Every circle is an ellipse. –  mrf Sep 20 '13 at 11:06
    
@mrf then if $h=0,$ does it mean that $a=b=k(constant)?$ –  J.H. Sep 20 '13 at 11:07

1 Answer 1

up vote 1 down vote accepted

The family of ellipses handled in the quoted passage was chosen specifically to have a simple equation in polar coordinates. Indeed, from the ratio $$ \frac{r}{d-r\cos\phi}=e $$ we easily get the polar equation $$ r=\frac{de}{1+e\cos\phi}\tag{1} $$ familiar to some of us from a course in celestial mechanics ;-)

Anyway, here the parameters that the user is free to choose are $d$ and $e\in[0,1)$. The other relevant coefficients: $a,b,h,c$ are then functions of $d$ and $e$, and cannot be chosen independently. For example, the center of an ellipse in this family is at the point $C=(h,0)=(-de^2/(1-e^2),0)$. As one of the focal points is fixed at the origin, $F_1=(0,0)$, the other focal point is then at $F_2=(2h,0)$, i.e. on the negative $x$-axis (assuming $d>0$).

So this family of ellipses does not include any of those with the familiar equation $$ \frac{x^2}{a^2}+\frac{y^2}{b^2}=1,\tag{2} $$ because the foci of those ellipses are off the origin unless $a=b$. But if $a=b$, then we have a circle, i.e. an ellipse with eccentricity $e=0$. But if $e=0$, equation $(1)$ immediately implies $r=0$, i.e. a circle with radius zero. So the only ellipse of form $(2)$ that is also of form $(1)$ is the degenerate ellipse consisting of a single point.

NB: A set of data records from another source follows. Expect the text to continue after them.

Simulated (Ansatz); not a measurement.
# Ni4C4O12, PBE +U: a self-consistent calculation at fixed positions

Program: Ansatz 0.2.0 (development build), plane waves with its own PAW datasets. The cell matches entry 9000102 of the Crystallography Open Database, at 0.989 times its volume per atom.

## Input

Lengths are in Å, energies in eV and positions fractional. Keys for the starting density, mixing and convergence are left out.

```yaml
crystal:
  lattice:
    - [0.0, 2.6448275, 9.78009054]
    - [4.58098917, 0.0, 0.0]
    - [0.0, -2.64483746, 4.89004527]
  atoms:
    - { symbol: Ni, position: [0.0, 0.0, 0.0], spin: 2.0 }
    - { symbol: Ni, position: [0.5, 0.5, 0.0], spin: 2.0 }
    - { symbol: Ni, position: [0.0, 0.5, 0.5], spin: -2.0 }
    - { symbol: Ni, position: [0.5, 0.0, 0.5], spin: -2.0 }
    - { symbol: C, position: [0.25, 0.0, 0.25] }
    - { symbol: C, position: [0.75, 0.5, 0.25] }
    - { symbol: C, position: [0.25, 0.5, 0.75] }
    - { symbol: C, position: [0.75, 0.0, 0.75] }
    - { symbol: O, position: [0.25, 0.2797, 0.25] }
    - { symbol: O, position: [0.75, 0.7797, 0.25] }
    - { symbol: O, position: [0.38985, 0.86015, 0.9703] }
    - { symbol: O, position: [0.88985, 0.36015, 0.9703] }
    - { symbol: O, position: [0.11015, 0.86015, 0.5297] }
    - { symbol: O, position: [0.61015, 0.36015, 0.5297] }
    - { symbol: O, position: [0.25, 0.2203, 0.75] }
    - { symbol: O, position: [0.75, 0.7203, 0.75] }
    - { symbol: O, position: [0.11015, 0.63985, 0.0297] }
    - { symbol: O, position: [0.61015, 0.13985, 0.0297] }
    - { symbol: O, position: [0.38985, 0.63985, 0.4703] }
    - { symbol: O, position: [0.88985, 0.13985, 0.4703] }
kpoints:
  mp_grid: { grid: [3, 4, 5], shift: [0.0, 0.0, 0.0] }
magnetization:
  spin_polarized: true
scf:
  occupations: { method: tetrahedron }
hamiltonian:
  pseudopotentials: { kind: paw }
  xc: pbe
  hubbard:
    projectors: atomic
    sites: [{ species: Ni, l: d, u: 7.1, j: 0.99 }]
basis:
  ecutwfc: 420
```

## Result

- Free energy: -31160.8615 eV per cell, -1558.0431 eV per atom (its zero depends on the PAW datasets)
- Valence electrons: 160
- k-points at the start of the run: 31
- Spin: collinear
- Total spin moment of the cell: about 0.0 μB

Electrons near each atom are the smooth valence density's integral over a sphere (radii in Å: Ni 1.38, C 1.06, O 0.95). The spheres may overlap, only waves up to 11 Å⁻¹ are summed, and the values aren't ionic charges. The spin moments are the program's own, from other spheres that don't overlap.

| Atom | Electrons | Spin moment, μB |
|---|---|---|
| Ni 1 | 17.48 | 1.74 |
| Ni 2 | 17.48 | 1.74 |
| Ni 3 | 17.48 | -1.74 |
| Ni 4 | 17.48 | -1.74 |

In other words. Here an ellipse is formed by the loci of the points $P$ with the property that the ratio of their distances from a focal point and from the directrix is a constant. On a circle the distance to a focal point is also a constant, so the distance to the directrix must also be a constant. For this to happen either the circle collapses to a single point, or the directrix is at infinite distance. The latter case can be gotten here by a limiting process: letting $d\to\infty$ in such a way that $de$ remains a constant $R$. Then we must have $e\to0$, and $(1)$ becomes $r=R$ as expected.

Yet in other words. If one of the ellipses under discussion has its center at the origin, then $$ h=-\frac{de^2}{1-e^2}=0. $$ This implies that either $d=0$ or $e=0$. In either case equation $(1)$ gives $r=0$, i.e. a single point.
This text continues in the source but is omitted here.